Count decks like Stuey Ungar
Count decks like Stuey Ungar

Count decks like Stuey Ungar

I saw a recent video of Doug about Ungar, which also included a reference to the famous prop bet he won to count down 6 decks of cards and name the last remaining card.

You can do that too and impress your friends. Or win a prop bet. Here is my method.

While going through the deck, you need to remember two counters. One for the suit, one for the rank.

Let's start with the suit, the easiest.
Clubs=1, Diamonds=2, Hearts =3, Spades = 0.
For one deck of cards, this sums up to 13*(1+2+3)=78. Start with counter=0 and add up numbers as you reveal cards and their suits.

If after 51 cards the sum is 78, the last card is a spade. 77 club. 76 Diamond. 75 means heart.

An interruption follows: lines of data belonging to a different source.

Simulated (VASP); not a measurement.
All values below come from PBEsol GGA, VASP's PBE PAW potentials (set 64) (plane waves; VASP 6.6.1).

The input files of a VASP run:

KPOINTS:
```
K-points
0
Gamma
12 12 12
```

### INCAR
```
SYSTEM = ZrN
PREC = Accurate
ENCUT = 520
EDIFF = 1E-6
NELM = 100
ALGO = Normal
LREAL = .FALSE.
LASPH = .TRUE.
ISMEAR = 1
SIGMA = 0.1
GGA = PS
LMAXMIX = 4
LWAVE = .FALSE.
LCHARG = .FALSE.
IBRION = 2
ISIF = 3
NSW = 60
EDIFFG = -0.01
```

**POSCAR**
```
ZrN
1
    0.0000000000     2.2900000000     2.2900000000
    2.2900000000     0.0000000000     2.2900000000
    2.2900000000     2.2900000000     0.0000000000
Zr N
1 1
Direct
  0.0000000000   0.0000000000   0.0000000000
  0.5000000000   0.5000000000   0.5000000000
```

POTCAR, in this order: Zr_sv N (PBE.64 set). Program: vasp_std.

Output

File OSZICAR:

You can make things easier and substract 6 every time the counter goes above 6. I'm that case 6=spade, 5 =clubs, 4=diamond and 3 is hearts.

The second counter is for the rank and goes the same way.
Ace=1, 2-10 = their value, Jack= 11, Queen = 12, King = 0.

Every time the rank counter goes above 13, substract 13 to keep things simpler.

After 51 cards the rank of the.last card is determined by 13-sum.

Congrats, you have remembered two numbers and now know the last card.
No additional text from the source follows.